Judge Stark Construes Additional Claim Terms at Defendants’ Request

Judge Leonard Stark has issued a supplemental claim construction order in a patent infringement case filed by Enova Technology against various manufacturers of hard drives and related encryption technologies. See Enova Tech. Corp. v. Initio Corp., C.A. No. 10-04-LPS, Order (D. Del. Feb. 19, 2013). We previously reported on Judge Stark’s original claim construction order. Now with trial approaching, Judge Stark has considered the defendants’ request for additional construction, including construction of several broader claim terms that include within them narrower claim terms previously construed. After construing the terms in question, he cancelled the scheduled claim construction hearing and advised the parties that trial would begin in its place.
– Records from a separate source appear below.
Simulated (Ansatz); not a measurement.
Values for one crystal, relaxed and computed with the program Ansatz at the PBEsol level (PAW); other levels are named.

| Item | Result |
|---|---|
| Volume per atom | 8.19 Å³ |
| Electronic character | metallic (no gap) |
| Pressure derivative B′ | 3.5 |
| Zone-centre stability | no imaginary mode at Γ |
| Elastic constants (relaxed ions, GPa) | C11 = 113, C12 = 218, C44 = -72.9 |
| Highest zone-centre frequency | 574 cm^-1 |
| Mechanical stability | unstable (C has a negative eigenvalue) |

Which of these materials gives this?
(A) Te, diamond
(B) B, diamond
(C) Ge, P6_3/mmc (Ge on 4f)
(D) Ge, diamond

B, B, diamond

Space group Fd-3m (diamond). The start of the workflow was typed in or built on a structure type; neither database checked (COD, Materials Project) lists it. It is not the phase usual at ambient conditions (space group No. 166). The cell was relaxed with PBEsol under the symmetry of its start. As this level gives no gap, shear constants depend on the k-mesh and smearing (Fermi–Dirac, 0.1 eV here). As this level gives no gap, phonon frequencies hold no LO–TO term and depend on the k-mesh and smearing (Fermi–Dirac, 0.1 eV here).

Judge Stark construed the following additional terms:
- “main controller”
- “a main controller receiving input from said at least one data stream interceptor and determining whether incoming data would be encrypted, decrypted or passed through based on the received input from said at least one data stream interceptor”
- “SATA protocol stack”

Judge Stark also found that the following additional terms did not require any construction:
- “data stream interceptor”
- “main controller”
- “data generating controller”
- “data storage controller”
- “cipher engine”
- “FIS (Fram Information Structure)”
- “cryptographic engine . . . for encrypting and decrypting at least a subset of data FISes (Frame Information Structures) communicated to or from the SATA protocol stack”
- “the main controller configured to cause . . . the SATA protocol stack to process a Register-Device to Host FIS [without decryption responsive to receiving the Register-Device to Host FIS from the interface of the device]”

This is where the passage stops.